We built a setup where a model split into an encoder and a decoder can run each part on a different backend, using our own component protocols. Is mixing Core AI and Core ML within a single inference pass something you would recommend, and what is the realistic cost at the boundary where we convert between MLMultiArray / MLTensor and NDArray? Is there a way to keep the encoder output resident on the GPU or ANE so it does not need a host round trip into the other backend?
Mixing compute between CoreML and CoreAI is definitely possible, some parts can be done without bridging cost, others may require synchronization:
In terms of mixing buffer types, MLMultiArray/MLShapedArray can be bridged without copy by using NDArray.View/RawView types to construct NDArray views from the memory of the MultiArray/ShapedArray . Then those views can be used as inputs to the CoreAI work (or construct mutable views for the outputs).
You can similarly bridge an MLTensor to an NDArray by first bridging MLTensor to an MLShapedArray and then bridge to NDArray as shown.

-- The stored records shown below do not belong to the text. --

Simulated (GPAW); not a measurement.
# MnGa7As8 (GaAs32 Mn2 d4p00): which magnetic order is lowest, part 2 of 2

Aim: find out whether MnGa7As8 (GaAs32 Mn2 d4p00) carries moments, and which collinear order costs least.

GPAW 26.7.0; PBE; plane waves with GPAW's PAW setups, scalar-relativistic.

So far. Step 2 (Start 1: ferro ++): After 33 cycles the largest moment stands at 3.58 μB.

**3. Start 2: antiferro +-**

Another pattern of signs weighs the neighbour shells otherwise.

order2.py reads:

However for the MLTensor bridging it sounds like you're trying to have an optimized asynchronous pipeline between the CoreML work and CoreAI model such that if both are running on GPU/Neural engine they share the same async flow without synchronizing to CPU in between. We have support for this with separate models/functions running through CoreAI only , however there isn't a way to put both the CoreML and CoreAI inference on the same async pipeline, you'd have to wait on the CPU for the first to complete, then dispatch the second one.